A coalition of Latino student groups, citing an environment of “isolation and distinct marginalization,” is calling for a strong University commitment to improve the academic and social experiences of Latino students, faculty, and staff.
“Princeton continually fails to provide support and resources to its Latino/a students, especially as compared to other Ivy League institutions,” the Latino Coalition of Princeton said in a report released in September.
The report urged the University to recruit more Latino faculty and administrators, bring Latino scholars to Princeton through a Diversity Scholars Exchange Program, create a Program in Latino Studies, and designate space and an administrator at the new Carl A. Fields Center to provide support for Latino students. According to the University, 378 Hispanic undergraduates are enrolled, about 7.8 percent of the total. The Graduate School has 69 Hispanic students, about 3 percent of the total.
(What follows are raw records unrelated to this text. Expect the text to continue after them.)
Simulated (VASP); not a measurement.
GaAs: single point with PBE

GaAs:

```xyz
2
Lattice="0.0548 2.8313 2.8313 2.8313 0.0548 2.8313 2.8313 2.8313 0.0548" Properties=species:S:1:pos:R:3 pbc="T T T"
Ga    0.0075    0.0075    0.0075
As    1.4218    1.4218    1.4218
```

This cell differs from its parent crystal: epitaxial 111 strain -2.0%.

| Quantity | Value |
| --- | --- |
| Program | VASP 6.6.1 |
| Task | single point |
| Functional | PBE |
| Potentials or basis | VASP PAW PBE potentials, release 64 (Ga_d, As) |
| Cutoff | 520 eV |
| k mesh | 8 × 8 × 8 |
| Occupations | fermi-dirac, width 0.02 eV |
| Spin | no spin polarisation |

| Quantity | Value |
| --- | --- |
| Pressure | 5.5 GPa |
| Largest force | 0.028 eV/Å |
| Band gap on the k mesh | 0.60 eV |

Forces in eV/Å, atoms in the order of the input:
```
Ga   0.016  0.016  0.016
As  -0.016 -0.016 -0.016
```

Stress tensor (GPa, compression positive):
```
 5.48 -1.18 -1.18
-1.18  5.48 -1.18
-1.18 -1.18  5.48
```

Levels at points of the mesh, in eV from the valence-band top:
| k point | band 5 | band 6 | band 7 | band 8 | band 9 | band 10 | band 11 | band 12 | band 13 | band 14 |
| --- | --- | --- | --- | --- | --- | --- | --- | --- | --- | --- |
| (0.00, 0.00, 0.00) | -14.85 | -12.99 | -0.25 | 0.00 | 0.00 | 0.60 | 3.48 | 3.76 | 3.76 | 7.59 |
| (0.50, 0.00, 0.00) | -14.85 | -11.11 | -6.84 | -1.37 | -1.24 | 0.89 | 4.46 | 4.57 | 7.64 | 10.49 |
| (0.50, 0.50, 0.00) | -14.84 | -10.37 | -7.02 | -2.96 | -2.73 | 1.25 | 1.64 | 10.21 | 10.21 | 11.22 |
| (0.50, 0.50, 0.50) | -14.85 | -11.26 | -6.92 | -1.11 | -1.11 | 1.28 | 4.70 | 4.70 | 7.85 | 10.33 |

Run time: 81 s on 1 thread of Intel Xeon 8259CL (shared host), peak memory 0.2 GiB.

The report described Princeton as lagging behind its peers in the field of Latino studies. While the expansion of the Program in Latin American Studies was praised, the report called for creation of another program — one “dedicated to the study of our experiences as a people here in the United States.” The report said that “a lack of Latino studies is a missed opportunity for Princeton students and faculty to be engaged in subject matter that is truly part of the American experience.”
Victoria Laws ’08, founder and chairwoman of the Latino Coalition and author of the report, said students prepared a report with similar conclusions in 1985. She said the University needs to make a major hire in the field of Latino studies to help attract other scholars, “or a program will not be feasible.” The coalition’s goal is “not just to make our experience better,” Laws said, but to “make Princeton a better institution.”
The report described the percentage of Hispanics on Princeton’s faculty as “embarrassingly low.” According to Dean of the Faculty David Dobkin, 2.5 percent of fulltime faculty members — 21 out of 849 — are Hispanic.
An Undergraduate Student Government survey, released in 2004, found that both Latino and black students gave low ratings to racial diversity, race relations, and social life as compared to their white and Asian peers.
Members of the coalition held a pair of public forums on the report and met with President Tilghman and other members of the administration. One recommendation — to expand a mentoring program for freshmen, developed by the Black Student Union — won quick approval. Janet Dickerson, vice president for campus life, said after meeting with Latino students that she had approved funds to expand the mentoring program to all minority students, beginning this fall.
Administrators need a better understanding of the issues raised, Dickerson said, noting the diversity within the groups represented by the coalition. But she added: “I’m confident that we can provide support for several of their ideas.”